Regarding point 1) --maxCooccurrencesPerItem

In order to compute the item-item-similarities a naive approach would 
have to consider all possible pairs of items which has quadratic 
complexity and obviously won't scale.

RowSimilarityJob which is at the heart of both RecommenderJob and 
ItemSimilarityJob ensures that only pairs of items that have at least 
been co-rated once are taken into consideration which helps a lot in 
recommendation usecases as most users have only rated a very small 
number of items.

However if you look at the distribution of the number of ratings per 
user or per item, it will usually follow a heavily tailed distribution, 
which means that there is a small number of items ("topsellers") with an 
exorbitant number of ratings as well as a small number of users 
("powerusers") that show the same behavior.

These powerusers and topsellers might slow down the similarity 
computation orders of magnitude (as all pairs of items that have been 
co-rated have to be considered which is still quadratic growth) without 
providing a lot of additional insight. I think Ted wrote a mail to this 
list some time ago where he confirmed this observation from his experience.

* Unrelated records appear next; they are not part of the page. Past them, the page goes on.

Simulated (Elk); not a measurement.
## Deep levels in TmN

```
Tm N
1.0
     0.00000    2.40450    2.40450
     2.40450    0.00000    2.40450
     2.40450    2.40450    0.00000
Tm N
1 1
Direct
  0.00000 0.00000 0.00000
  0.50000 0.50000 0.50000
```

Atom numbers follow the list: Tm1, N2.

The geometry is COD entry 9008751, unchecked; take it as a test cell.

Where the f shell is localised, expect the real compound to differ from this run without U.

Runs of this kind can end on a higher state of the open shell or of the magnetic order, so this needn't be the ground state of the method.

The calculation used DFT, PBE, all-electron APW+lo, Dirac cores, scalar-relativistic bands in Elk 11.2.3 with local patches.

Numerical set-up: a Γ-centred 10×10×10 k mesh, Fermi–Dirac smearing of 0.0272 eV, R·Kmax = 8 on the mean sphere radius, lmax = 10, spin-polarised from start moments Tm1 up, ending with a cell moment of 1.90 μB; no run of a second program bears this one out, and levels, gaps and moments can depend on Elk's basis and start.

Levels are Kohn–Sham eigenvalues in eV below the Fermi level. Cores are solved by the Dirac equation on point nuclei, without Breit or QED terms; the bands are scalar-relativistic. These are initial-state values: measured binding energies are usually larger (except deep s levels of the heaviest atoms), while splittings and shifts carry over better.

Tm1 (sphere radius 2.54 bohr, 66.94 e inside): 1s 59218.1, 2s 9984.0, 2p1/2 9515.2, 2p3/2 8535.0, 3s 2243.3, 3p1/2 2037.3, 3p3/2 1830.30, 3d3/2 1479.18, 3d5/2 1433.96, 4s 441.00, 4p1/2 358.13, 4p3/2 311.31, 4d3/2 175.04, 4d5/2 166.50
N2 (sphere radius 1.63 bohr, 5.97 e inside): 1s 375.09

So we need some way to sample down these ratings which is done in 
MaybePruneRowsMapper with a very simple heuristic using 
--maxCooccurrencesPerItem that only looks at the portion of data 
available for that single mapper instance and might throw away ratings 
for very frequently rated items.

I think this is a point where a lot of optimization is possible, Mahout 
should provide support for customizable sampling strategies here, like 
looking only at the x latest ratings of a user for example.

--sebastian

[1] Sarwar et. al. "Itembased Collaborative Filtering Algorithms" 
http://portal.acm.org/citation.cfm?id=372071

On 14.07.2011 16:11, Kris Jack wrote:
> Hello,
>
> I'm trying to get a better understanding of the following 2 RecommenderJob
> parameters:
> 1) --maxCooccurrencesPerItem (integer): Maximum number of cooccurrences
> considered per item (100)
> 2) --maxSimilaritiesPerItem (integer): Maximum number of similarities
> considered per item (100)
>
> Could you please help me to understand these in terms of a recommender job
> where we are trying to recommend items to users?
>
>  From what I see, maxCooccurrencesPerItem first gets used in job 4/12 in the
> pipeline, the MaybePruneRowsMapper job.  Does maxCooccurrencesPerItem limit
> the number of cooccurrences that are kept for that item?  Is this limit
> within a single user's set of items or globally for all users?  For example,
> if a user has 100 items then each item can be seen to cooccur with the 99
> other items.  Taking all user libraries, however, assume that it cooccurs
> with 1,000,000 other items.  Does maxCooccurrencesPerItem limit the number
> of cooccurrences on a user item set basis or is this applied to the set of
> items with which the item cooccurs with regard to all user libraries?  Also,
> how is the selection made (most frequent or first found)?
>
> maxSimilaritiesPerItem first gets used in job 7/12 in the pipeline,
> EntriesToVectorsReducer.  Does this cap the number of rows that are compared
> with one another?  Are the rows cooccurrence vectors of items for a given
> user by this point in the process?
>
> Thanks,
> Kris
>